Re: [h2] A single update can 10x the filesize of the database

2024-03-17 Thread Vincent
Hello,

I am not a maintainer of H2 but I was curious and I have quickly looked at 
your test case.
If I print the filestore stats after the inserts/update, I think the 
behavior is quite normal/expected actually.

After the inserts, we have:
info.FILL_RATE=100
info.CHUNKS_FILL_RATE=99
info.CHUNKS_FILL_RATE_RW=100
info.CHUNK_COUNT=148

Meaning the file is quite packed: No empty space in the file 
(FILL_RATE=100%) and all chunks in the file are fully used (no dead pages, 
CHUNKS_FILL_RATE=99%)

Directly after the update:
info.FILL_RATE=100
info.CHUNKS_FILL_RATE=10
info.CHUNKS_FILL_RATE_RW=100
info.CHUNK_COUNT=1062

As expected the number of chunks has greatly increased: The update takes a 
while and the filestore autocommit is triggered regularly (after a very 
small period of time or if pending changes size is bigger than a threshold, 
cf. WRITE_DELAY, MVStore autoCommitBufferSize), creating a lot of new 
chunks at the end of the file. -> Chunks fill rate has dropped to 10%, 
meaning most of the chunks contain mostly dead pages. And that has explains 
why you see a ~10 times file size increase btw.

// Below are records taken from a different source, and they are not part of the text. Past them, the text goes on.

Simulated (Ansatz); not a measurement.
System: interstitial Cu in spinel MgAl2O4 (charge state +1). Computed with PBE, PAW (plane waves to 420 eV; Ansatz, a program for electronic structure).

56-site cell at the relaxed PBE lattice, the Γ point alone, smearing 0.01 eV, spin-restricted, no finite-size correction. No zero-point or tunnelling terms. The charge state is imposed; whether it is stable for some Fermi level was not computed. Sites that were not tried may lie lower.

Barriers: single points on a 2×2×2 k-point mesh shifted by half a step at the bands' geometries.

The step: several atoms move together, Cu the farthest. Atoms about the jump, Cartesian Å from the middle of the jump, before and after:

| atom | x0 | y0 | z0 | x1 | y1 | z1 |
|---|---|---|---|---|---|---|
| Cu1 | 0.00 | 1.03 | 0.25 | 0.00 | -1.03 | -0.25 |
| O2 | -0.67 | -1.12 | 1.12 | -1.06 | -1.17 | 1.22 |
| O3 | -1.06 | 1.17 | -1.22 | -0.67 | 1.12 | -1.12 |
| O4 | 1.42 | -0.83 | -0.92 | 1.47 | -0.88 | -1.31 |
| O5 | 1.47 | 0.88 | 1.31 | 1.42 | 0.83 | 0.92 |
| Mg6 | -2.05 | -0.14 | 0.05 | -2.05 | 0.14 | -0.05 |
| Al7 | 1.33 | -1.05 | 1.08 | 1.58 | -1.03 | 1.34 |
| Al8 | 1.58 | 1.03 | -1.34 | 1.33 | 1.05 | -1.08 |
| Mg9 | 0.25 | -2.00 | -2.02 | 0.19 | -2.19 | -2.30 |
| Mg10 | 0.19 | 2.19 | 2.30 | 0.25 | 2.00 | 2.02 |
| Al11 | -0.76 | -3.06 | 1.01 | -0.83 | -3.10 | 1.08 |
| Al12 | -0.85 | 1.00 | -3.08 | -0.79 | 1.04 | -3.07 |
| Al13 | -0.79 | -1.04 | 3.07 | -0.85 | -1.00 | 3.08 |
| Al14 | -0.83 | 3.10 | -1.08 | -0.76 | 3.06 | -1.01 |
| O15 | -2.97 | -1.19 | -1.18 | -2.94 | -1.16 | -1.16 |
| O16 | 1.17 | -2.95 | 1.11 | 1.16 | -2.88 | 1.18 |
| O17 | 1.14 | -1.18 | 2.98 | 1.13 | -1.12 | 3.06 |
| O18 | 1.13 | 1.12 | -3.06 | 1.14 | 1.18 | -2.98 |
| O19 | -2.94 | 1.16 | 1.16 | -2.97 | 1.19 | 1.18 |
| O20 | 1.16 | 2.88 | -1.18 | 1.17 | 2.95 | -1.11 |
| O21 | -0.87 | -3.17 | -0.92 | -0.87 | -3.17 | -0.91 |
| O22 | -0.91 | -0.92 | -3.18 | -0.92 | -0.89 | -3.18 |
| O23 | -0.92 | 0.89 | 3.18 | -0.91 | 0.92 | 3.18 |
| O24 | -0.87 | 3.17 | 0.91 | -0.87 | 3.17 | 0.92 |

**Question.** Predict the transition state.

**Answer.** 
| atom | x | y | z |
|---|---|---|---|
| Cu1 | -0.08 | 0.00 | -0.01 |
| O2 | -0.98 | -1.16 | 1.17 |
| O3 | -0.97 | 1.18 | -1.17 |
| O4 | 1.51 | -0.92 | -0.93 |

But then H2 has a background housekeeping that kicks in (after some time 
because you use the default RETENTION_TIME of 45 sec. meaning it cannot 
rewrite immediately the chunks).
We end up with those stats:
info.FILL_RATE=11
info.CHUNKS_FILL_RATE=98
info.CHUNKS_FILL_RATE_RW=99
info.CHUNK_COUNT=223

So H2 did rewrite most of the chunks and then deleted the chunks containing 
only dead pages: There was a big decrease of the numbers of chunks from 
1062 containing mainly dead pages (CHUNK_FILL_RATE=10%) to 223 chunks with 
mainly alive pages (CHUNK_FILL_RATE=98%).
Now the file contains a lot of "empty space" (FILL_RATE=11%), as dead 
chunks are considered as free/empty space and alive chunks are probably at 
the end of the file.
That means that while the file remains quite large, any new chunks that 
will be created will use the freed space and the file will not increase 
anymore.
After additional writes, you could even probably end up in a situation 
where new chunks are written in the empty space at the beginning of the 
file, freeing the chunks at the end of the file and that would trigger a 
truncation of the file (=> file size reduction)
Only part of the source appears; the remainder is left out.